Conceding, without deciding, that the city was bound to maintain that portion of the street where the shut-off pipe was located in a reasonably safe condition for persons using the street in the exercise of ordinary care, it must be conceded that plaintiff cannot recover (Whalon vs. Sewerage & Water Board, 142 La. 735, 77 So. 530; Peetz vs. St. Charles Street R. R. Co., 42 La. Ann. 540, 7 So. 688; Burke vs. Tricalli, 124 La. 774, 50 So. 710), unless it can be said that the failure to exercise ordinary case was excusable by reason of her alarm occasioned by her anxiety at what she conceived to be the condition of the child.

The authorities which are cited by the plaintiff in support of her contention in that respect we do not think are in point.

*222In Mayronne vs. Keegan, 117 La. 661, 42 So. 212, in which the syllabus on original hearing reads:

“Where a boy ten years of age was walking at night on a public levee, and was frightened by dogs, and thereupon- ran down into a street and came into violent contact with certain pieces of machinery negligently left in the public thoroughfare by the employees of the defendant, and was thereby seriously injured, the defendant will be held responsible in damages.
“In such cases the unlawful obstruction of the street is the proximate cause of the injury, and it is no excuse that, defendant did not anticipate that any person would approach the street from the levee or would be frightened therefrom by the pursuit of dogs”—

is distinguishable from the present case in many respects, and especially in that the plaintiff in the case cited acted in an emergency where his safety was apparently imperilled, while in the present instance the assumed emergency or peril under which the plaintiff acted related to another, and in such situation it is generally conceded that in order for the person injured to be excused from exercising ordinary care, or negligence, the emergency must have been produced by the act of the defendant (R. C. L., Negligence, Yol.' 20, Sec. 108 et sect.; 29 Cyc. 524); and it is not, of course, contended that the emergency in which plaintiff acted was created by the defendants.

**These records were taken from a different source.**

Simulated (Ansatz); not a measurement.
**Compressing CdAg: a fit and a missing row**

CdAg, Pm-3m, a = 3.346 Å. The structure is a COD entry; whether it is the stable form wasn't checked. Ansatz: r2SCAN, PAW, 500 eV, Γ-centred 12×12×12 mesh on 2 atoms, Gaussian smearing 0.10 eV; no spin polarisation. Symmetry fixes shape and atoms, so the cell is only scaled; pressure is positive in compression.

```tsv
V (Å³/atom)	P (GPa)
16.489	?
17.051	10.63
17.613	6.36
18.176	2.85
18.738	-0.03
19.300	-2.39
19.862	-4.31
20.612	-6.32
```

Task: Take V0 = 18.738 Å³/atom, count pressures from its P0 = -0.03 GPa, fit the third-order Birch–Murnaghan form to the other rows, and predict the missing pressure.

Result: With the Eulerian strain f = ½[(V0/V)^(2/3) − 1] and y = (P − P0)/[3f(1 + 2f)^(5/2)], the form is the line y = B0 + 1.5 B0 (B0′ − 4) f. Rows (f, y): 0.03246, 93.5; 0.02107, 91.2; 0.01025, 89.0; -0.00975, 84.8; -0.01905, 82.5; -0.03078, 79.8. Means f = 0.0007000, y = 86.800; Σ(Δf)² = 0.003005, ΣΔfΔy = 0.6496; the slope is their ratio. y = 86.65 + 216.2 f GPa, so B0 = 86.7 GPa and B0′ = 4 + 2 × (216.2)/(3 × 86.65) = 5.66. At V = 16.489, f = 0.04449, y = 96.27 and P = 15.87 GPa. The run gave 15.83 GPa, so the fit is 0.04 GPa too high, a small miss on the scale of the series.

There are other cases cited by plaintiff in which a pedestrian was held not to have been guilty of negligence in failing to observe an obstruction or defect in the street by reason of the fact that his attention was diverted from the street on account of it being necessary for him to observe the traffic, or in having his attention directed to other matters which the city should have reasonably apprehended would be the case; which, of course, are recognized to be distinguishable from the present case.

The judgment appealed from is affirmed.